The History of Music

Music is a universal part of every society throughout history. Due to this far reaching spread it is believed by some that music was developed before our ancient ancestors left Africa. The word ‘music’ itself is derived from Greek mousikē tekhnē (art of the muses). The muses were Greek goddesses associated with inspiration within literature, science and the arts.

Music is affected by the culture surrounding it and continues to evolve and change. As a result we have a wide variety of styles across the world from Tuvan throat singing to drum and bass.
As music evolves with the surrounding culture, it can be a time capsule that captures a period of time within a culture. Music is often influenced by the events and beliefs of the time frame it was created. One way to see this in action is to compare contemporary British music from the 70s to the 00s.

History of Instruments

A musical instrument is defined as an object created to produce musical sounds. The oldest musical instrument found was a 60,000 year old Neanderthal flute carved from a cave bear thigh bone. The flute was found  in Divje babe cave near Cerkno in Slovenia. The flute is about 11.4 cm long and part of a permanent exhibition at National Museum of Slovenia. Most historians believe flutes like this one were among the first instruments created.

History of the Guitar

The guitar is a type of chordophone instrument, these types of instruments create sound via vibrating strings. The exact origin of the guitar itself is generally unknown although there are several hypothesis. One belief is that it originates from the Greek kithara (the lyre is descended from this instrument). The kithara was a string instrument the god Apollo was often depicted using, although according to myth the first kithara was created by the god Hermes using a turtle shell.

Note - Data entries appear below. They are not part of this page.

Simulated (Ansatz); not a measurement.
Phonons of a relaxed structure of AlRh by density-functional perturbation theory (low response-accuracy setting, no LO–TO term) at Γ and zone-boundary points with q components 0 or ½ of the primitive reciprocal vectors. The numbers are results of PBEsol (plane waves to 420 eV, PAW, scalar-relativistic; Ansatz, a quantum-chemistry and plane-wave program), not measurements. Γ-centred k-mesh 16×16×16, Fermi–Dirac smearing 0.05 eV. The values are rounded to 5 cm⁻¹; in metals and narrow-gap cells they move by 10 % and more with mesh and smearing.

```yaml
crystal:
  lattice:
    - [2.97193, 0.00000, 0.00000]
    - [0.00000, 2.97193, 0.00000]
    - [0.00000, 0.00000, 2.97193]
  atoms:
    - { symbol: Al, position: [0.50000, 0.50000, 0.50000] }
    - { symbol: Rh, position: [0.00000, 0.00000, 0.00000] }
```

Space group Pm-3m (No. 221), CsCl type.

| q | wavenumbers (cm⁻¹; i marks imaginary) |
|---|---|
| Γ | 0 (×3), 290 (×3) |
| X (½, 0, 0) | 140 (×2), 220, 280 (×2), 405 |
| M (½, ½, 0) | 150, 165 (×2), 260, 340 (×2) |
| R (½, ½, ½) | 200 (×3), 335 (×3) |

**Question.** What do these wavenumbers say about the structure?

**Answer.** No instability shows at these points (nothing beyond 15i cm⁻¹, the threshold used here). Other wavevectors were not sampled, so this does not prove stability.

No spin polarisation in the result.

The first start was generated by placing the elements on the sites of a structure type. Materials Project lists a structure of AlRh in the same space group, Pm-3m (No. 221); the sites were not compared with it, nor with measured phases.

The more likely origin story is that the guitar is a descendant of the lute. This ancient string instrument was used by the Hittites, Elamites, Assyrians, Mari, Babylonians and Hurrians around 2330-2000 B.C.. It eventually passed onto the Egyptians by 1500 B.C. who in turn passed it onto the Greeks around 320 B.C. The lute eventually spread north into Europe and east into Asia. Art from these time periods depicting people playing the instrument, along with writing and surviving instruments are how historians trace the spread of the instrument. Today across the world there are a variety of string instruments descended from the lute.

In Europe the lute was developed into two variations, one where the strings were plucked and one where a bow was used (like a violin). These variations eventually developed into instruments such as the fiddle, viola, vielle, citole, guitarra/guiterne and mandola/mandore. During the seventeenth century a five course gut string variation known as the baroque guitar became fashionable thanks to Italian actors working in Paris. This instrument replaced the renaissance lute as the most commonly found instrument within homes in Europe.

During the second half of the eighteenth century the doubled strings of the baroque guitar became single strings and by the end of the century six string guitars were fashionable. During the nineteenth century Antonio de Torres Jurado created the modern classical guitar.